I see reasons why disallowing may be good, more over I mention this as a oneway to solve this situation. I also see reasons for allowing remote processesto be added to registry and allowed in `nsend`, and see one use case [1] that can
be easily implemented with this design. But I don't see any reason for allowingremote processes in local registry, but disallowing them in nsend.Yes sorry I misunderstood that part - I thought we'd done this on purpose but it's clearly just an oversight. You're right that we should aim for consistency.
Hi, Tim.
I've sent email to erlang-questions mailing list [1] , asking about the
reasons for the current behaviour and their thoughts on unified
semantics, I hope it will throw some more light on the situation.

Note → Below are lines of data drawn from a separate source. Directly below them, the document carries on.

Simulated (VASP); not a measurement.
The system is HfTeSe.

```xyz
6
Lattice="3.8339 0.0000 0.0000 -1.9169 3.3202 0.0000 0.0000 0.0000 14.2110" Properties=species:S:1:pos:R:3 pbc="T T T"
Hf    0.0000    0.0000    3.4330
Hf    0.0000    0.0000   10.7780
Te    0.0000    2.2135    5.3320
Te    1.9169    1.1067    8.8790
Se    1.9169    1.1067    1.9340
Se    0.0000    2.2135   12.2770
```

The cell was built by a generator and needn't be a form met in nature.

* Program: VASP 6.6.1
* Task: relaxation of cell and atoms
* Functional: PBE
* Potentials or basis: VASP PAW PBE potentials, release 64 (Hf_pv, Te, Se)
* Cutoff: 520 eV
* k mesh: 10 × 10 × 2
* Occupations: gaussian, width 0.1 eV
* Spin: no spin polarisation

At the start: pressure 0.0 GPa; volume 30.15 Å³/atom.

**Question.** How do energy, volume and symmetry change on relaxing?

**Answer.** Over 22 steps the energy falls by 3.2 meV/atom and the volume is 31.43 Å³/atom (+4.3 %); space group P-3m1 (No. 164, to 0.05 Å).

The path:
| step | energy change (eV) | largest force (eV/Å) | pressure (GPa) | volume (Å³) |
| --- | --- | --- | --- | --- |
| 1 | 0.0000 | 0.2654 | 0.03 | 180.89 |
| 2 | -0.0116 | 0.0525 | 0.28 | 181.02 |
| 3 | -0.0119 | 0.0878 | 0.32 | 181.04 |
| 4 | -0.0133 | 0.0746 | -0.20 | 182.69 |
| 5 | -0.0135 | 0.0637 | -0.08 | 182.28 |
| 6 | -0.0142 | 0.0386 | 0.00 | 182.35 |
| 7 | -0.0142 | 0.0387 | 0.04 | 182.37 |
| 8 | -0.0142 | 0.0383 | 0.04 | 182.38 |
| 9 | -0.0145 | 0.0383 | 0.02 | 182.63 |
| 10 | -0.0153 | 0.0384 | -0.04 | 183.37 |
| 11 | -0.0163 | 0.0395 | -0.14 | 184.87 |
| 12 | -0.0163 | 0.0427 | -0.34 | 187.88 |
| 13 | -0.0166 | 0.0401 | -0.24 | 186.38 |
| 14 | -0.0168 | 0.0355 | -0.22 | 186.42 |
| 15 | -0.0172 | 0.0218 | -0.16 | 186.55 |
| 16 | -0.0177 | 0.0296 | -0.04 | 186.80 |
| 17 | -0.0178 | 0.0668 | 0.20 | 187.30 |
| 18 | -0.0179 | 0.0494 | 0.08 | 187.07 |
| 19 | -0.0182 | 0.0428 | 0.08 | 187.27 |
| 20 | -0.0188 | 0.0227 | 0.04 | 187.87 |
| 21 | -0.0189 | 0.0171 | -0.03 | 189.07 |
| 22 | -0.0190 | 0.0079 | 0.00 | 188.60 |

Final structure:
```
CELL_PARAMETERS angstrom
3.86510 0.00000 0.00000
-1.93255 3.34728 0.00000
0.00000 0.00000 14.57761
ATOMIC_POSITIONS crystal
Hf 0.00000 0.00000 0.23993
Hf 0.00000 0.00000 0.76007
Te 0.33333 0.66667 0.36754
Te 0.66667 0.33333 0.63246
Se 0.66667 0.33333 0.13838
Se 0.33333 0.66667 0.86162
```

[1] https://groups.google.com/forum/m/#!topic/erlang-programming/xBBrFBLAANk
Thanks Tim, sorry for the slow reply.
So my initial thought is certainly that in general we stuck to the
Erlang's unified semantics and only deviated on any issue after careful
thought. I don't recall giving much thought to the process registry.
So it's good that people are considering it carefully now, but
personally I'd consider it by starting from the unified semantics and
asking if there's any compelling reason to deviate (rather than the
other way around).
> Now, whilst I do not object to changing distributed-process to support this
> in principle, it concerns me that we will try to then build reliable
> distributed algorithms based upon it, and the semantics for it are
> undefined. It also introduces the need to monitor processes on remote nodes
> whenever they're registered, or risk the registry filling up with garbage
> pids that are no longer valid on their home node. That seems like a big
> ugly mess to me.
Yep, semantics are important.
So I've re-read the unified semantics paper and indeed it is very clear
that you can register remote pids in the local registry (and local pids
in a remote registry) and that nsend works as you'd expect. That is you
can nsend using the local registry to send to a local or remote process
(depending on what is registered locall), or you can nsend using a
remote registry in which case the nsend goes to that node, the lookup is
done there and again the message can be sent to a local or remote
process. (Note that this means that it's possible to nsend to one node,
and have the message ultimately delivered to another node).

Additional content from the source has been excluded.